A society that continues to be divided through fear. Fear mostly of “the other” – and the other simply being anyone who doesn’t adhere to their stance. A regional environment that has probably persuaded more Jordanians to not “rock the boat” or risk anything in the name of change, in the fear that it would destabilize the country. The path to democracy in Tunisia and Egypt growing suspicious enough that many Jordanians have grown disenchanted with political change, and more specifically with the thought of Islamists leading that change. A Syria ripped apart, setting a difficult backdrop for anyone calling for genuine change in Jordan’s political system. And so we wait.
Suffice to say, it is difficult to make sense of, or simplify, a very complex political scene. So where do we go from here?

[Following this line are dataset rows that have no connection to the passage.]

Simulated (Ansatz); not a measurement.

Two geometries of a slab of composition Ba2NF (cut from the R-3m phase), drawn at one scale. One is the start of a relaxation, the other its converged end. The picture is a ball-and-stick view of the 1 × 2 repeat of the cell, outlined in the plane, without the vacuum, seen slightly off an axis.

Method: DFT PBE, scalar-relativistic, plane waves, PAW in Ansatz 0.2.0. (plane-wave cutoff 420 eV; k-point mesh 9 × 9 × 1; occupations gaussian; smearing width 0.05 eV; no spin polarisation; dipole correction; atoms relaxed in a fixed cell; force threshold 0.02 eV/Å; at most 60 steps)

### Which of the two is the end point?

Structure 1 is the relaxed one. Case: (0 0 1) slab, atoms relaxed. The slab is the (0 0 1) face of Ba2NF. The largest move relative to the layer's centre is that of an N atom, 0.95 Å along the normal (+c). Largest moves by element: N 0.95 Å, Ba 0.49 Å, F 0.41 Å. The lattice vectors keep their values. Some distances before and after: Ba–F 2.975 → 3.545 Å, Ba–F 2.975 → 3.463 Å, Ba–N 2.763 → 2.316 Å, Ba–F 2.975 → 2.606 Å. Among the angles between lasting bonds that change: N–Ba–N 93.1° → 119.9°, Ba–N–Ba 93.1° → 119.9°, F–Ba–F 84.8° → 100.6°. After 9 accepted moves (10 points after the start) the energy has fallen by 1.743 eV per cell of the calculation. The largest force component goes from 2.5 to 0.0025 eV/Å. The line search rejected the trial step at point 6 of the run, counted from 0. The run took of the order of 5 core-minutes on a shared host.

Recently, HM King Abdullah published the first of what are expected to be a series of “discussion papers” circulated through the media. The goal of these papers – as has been stated – is for the King to share “his vision” of a future Jordan with everyone, in an effort to encourage public debate. A noble pursuit no doubt, and this post is an attempt to take up that challenge for discussion. With this in mind, while these papers are, in my opinion, a decent effort to communicate with the population, reading through the document was a stark reminder of just what is wrong with Jordan and the direction it doesn’t seem to be going in. Reading through it one manages to glean a very positive vibe, and there is little in it that one can disagree with in an absolute fashion. In the paper, the King champions democracy, mutual respect amongst citizens, good citizenship, accountability, and compromise. These universal values may go without saying in the 21st century, but Jordanians do need to hear them said (or written) out loud and publicly by the country’s central leadership. But here’s the crux of issue…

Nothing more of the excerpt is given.